IBM researcher Craig Gentry discusses breakthrough
Last month, IBM announced that researcher Craig Gentry made a cryptographic breakthrough with big implications for data privacy. The so-called “fully homomorphic encryption” technology is years away, according to IBM, but its promise for companies that handle and store individuals’ data is anticipated to be profound.
”[Fully homomorphic encryption] would give us new confidence that you can secure the world’s infrastructure and bring intelligence to it without exposing data to greater risks,” the head of IBM’s research arm told Forbes.
Researcher Craig Gentry discusses the breakthrough here.
IAPP: Is the anticipated implementation platform-neutral (i.e., will it support any database structure)?
Gentry: Yes. Abstractly, you can view a ciphertext as a secure box that holds a message. Now, suppose that you have several messages m_1, ...m_t (or several database entries) that are encrypted under the same public key—i.e., the messages are, in some sense, inside the same box. If the encryption scheme is fully homomorphic, then, for any efficiently computable function f, you can use the encryptions of m_1, ..., m_t to compute a ciphertext that encrypts f(m_1, ...m_t) -- i.e., you get f (m_1, ..., m_t) inside the same box—and you can compute this new ciphertext without the secret decryption key.

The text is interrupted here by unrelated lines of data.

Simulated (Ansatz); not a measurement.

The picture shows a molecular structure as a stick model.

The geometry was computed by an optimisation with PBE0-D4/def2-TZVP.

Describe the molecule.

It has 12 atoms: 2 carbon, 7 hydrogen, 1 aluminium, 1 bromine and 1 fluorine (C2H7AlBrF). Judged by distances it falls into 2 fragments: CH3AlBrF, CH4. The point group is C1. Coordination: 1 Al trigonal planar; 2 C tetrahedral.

For example, a user could store encryptions of m_1, ..., m_t on a database server. Suppose that the user later wants some function of its data—i.e., f(m_1, ..., m_t). This function f might be a JOIN query, or it might output all of the entries containing some substring, ... whatever. Using the fully homomorphic encryption scheme, the server can compute an encryption of f(m_1, ..., m_t), send that ciphertext to the user, and the user decrypts it to recover the desired information.
Again, as long as you can compute the function f reasonably efficiently, then you can compute the same function over encrypted data (getting an encrypted result), though computing the function over encrypted data takes much longer. In particular, the scheme is independent of the data structures used. (In contrast, most likely the function f that you want to compute would be dependent on the data structure.)
IAPP: Does the current implementation encrypt at the table, column, or field level, or are these reference models inapplicable?
Gentry: There isn’t an ”implementation” yet; currently, there is only a mathematical description of the scheme.
The reference models are inapplicable, as stated above. Any program or database-querying system could be ”compiled” into an (encypted) program or (encrypted) system that has encrypted input and output.
IAPP: How does it compare to other fully homomorphic encryption schemes? What makes it different?
Gentry: There aren’t any other fully homomorphic encryption schemes. A bit more accurately, and to get a bit technical, there are previous schemes but their performance (running time) depends *exponentially* on the function f that you are computing, whereas the running time of my scheme depends only *polynomially* on the function f. In other words, to put it simply, even though my current scheme is rather slow, previous schemes would be much, much slower—ridiculously slower—for mildly complex functions f.
IAPP: A Forbes article on your scheme mentioned that the current application is cumbersome, and that years of newly developed efficiencies will be required to make it commercially viable. Can the technology be implemented (albeit, inefficiently) on typical current datawarehouse hardware, or are you anticipating that hardware advances over the coming years would make this viable? Is the sense that optimization of the algorithm will improve performance, or that computing hardware will advance to make this unnecessary?
Gentry: I’m optimistic that, over the next couple of years or so, researchers will find ways to make the algorithms themselves significantly faster, and that the algorithmic speed-up will be much larger than the hardware speed-up over this period. I think it makes sense to find this low-hanging fruit before commercializing it.
It’s dangerous to speculate on when it will be ready to be used on databases...
One issue is that, although part of the appeal of my scheme is that it is ”fully” homomorphic in the sense that it can handle arbitrary functions f, my scheme performs significantly better if the complexity of the function f falls below a certain threshold. Once the complexity of f goes above a certain threshold, I need to use a technique that I call ”bootstrapping,” a computationally-intensive operation in which I ”refresh” the intermediate ciphertexts on my way to computing the eventual output ciphertext (an encryption of f(m_1, ..., m_t)). However, if the complexity of f falls below the threshold, I can get by without using bootstrapping, and the scheme is much closer to being practical for such functions. I would imagine that relatively simple functions, such as a JOIN operation in a database query, would fall into this below-the-threshold category.